Assad: Forces ‘need more time’ to win Syria battle

The Syrian president made the comments yesterday, in which he also dismissed talk of buffer zones.

This citizen journalist image shows people walking past a gutted police station flying the Syrian revolutionary flag after fighting between rebels and Syrian troops in the Yarmouk camp for Palestinian refugees in south Damascus, Syria
This citizen journalist image shows people walking past a gutted police station flying the Syrian revolutionary flag after fighting between rebels and Syrian troops in the Yarmouk camp for Palestinian refugees in south Damascus, Syria
Image: Anonymous/AP/Press Association Images

THE UN SECURITY Council was to meet today to tackle deteriorating humanitarian conditions in Syria, a day after President Bashar al-Assad rejected moves to create buffer zones in his country.

Pressure

The meeting comes as violence whipped through eastern suburbs of Damascus, where activists said clashes broke out between the Syrian army and rebels before dawn this morning following a bloody day in which 44 civilians were killed in the capital alone.

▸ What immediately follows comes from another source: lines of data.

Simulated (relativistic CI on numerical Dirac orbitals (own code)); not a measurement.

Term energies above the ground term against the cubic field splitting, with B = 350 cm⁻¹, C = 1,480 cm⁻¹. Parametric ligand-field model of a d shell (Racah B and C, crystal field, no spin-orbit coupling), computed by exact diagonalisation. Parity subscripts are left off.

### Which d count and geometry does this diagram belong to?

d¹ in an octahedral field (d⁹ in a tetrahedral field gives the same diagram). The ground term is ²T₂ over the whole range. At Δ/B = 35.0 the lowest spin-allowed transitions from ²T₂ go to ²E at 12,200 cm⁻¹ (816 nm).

Regional pressure mounted on Assad when Egyptian President Mohamed Morsi told a summit in Tehran the uprising in Syria is against an “oppressive regime” and a continuation of the Arab Spring, embarrassing Iran, which strongly supports the Damascus regime.

Morsi’s comments sparked a walkout by the Syrian delegation, Egyptian state media said.

Buffer zones

Turkey has floated the idea of creating buffer zones within Syria to receive those displaced by the conflict so they do not flood across the borders into neighbouring countries.

Assad, however, scoffed at the idea in an interview on Wednesday with pro-regime Addounia TV channel.

Talk of buffer zones firstly is not on the table and secondly it is an unrealistic idea by hostile countries and the enemies of Syria

He also said his forces need more time to win the battle in Syria, amid fresh fighting, which according to the Syrian Observatory for Human Rights killed another 128 nationwide on Wednesday – 77 civilians, 19 rebels, 32 soldiers.

The Syrian Revolution General Council, a network of local activists, said gunfire reverberated today around the Qaboon district in eastern Damascus, where rebels earlier in the week claimed to have shot down a helicopter.

The Local Coordination Committees, another activist network, said fighting also broke out in southern Tadamun neighbourhood, where shelling and machinegun fire was heard.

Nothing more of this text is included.